A surf story for the ages—all ages

September 8, 2011 

Just imagine the sand that’d be flying these days if a band of wild, salty teenagers turned a 9-bedroom mansion in the exclusive Malibu Colony into their flophouse, lazily draping themselves across a couch they’d hauled out front or dropping a new engine into their Woodie for the whole neighborhood to see and hear.

Back then, they were too young to know—or to even give a hoot—that they were creating a culture that would come to define Southern California in the ‘60s and beyond. These were the real beach boys and girls, mastering one of the world’s best surf breaks during the sport’s breakout years. They were the young, the proud, the hard-partying members of the Malibu Surfing Association.

This weekend, the association will once again be hosting its annual MSA Classic, bringing together the best surf clubs in the world to compete at Malibu’s legendary “First Point” at Surfrider Beach. But this time, expect a few more graybeards in the lineup and on the shoreline.

This year’s contest commemorates the 50th anniversary of the Malibu Surfing Association, a multi-generational stretch that has seen the sport explode into a multibillion dollar industry. In addition to hosting contests, the MSA prides itself on its active involvement with a variety of environmental issues impacting the water and beach of Surfrider. According to MSA President Michael Blum, the group’s invitation-only membership ranges in age from 8 (“he’s still on the learning end of surfing”) to 80 (he sometimes has some trouble getting his waves”).

“What it all comes down to,” Blum says of the club’s mission “is that we have Malibu in our name, and that beach means a tremendous amount to us.”

Among the many current and former members who’ll be on hand this weekend is Butch Linden, one of the MSA’s eight founders and its first president. It was Linden’s home in the Colony where young surfers from here and abroad would drop by, sometimes staying for months.

“My mom loved kids,” says Linden, now 68 and still surfing. “They were going to get breakfast, lunch, dinner, whatever.”

Linden, one of the first to tackle the treacherous Pipeline on Oahu’s North Shore, says that when the group was formed in November, 1961, surf clubs from San Diego to Santa Cruz were competing against each other. Linden and his highly skilled pals figured they could take on all comers. “We were the extreme kids,” he says.

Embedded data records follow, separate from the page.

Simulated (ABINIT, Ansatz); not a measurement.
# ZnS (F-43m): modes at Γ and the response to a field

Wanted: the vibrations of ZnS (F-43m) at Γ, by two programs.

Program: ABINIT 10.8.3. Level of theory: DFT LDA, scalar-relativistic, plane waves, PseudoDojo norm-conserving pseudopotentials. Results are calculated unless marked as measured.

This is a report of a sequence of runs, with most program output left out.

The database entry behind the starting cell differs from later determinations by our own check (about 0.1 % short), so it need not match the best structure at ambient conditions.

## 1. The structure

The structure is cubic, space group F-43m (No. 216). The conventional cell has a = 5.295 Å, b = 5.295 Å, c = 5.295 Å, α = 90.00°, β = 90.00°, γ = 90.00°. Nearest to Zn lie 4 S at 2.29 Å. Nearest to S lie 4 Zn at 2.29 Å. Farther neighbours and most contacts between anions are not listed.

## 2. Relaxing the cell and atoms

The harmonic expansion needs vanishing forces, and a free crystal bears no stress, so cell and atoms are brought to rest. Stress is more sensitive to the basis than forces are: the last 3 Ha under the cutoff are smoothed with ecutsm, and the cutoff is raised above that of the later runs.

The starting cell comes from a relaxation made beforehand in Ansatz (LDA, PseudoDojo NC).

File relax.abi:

Two years after its founding, the MSA held its first invitational at Surfrider, where the land was still owned by the Rindge-Adamson family, owner of Adohr Farms, one of the country’s largest dairies. Concerned about liability and looking for a way to dissuade the young surfers, the family said the boys would first have to obtain a $1 million insurance policy from Lloyds of London. With the help of an adult sponsor, Linden says, “we pulled it off.”

Before long, dozens of kids were flocking to the club’s weekly gatherings at the Malibu Inn. “We met every single Tuesday for eight years,” says Linden. (Now it’s once a month.) The membership included teenagers from a few famous neighborhood families, including the Hilton brothers. “We had so much fun. We had parties all the time. It was really something.”

Surf clubs, of course, aren’t for everyone. The sport is highly individualistic, with most of the accomplished surfers—and even those who are not so accomplished—always working to position themselves for the maximum number of waves during a session. That’s particularly true at Surfrider.

“You have to be ready for it. You have to have your mindset ready to battle the crowds out there,” says MSA member Julie Cox, who prefers the mellower scene at Leo Carrillo, north of Surfrider.

Cox says she grew up in team sports, playing high school basketball in Agoura Hills. So joining the MSA in 1996 at the age of 16 to surf competitively seemed a natural fit.

“It helped push my surfing level forward,” says Cox, 31, operations manager of the California Surf Museum in Oceanside. “And you get really stoked if another Malibu girl makes it through her heat. You get to root for your friends.”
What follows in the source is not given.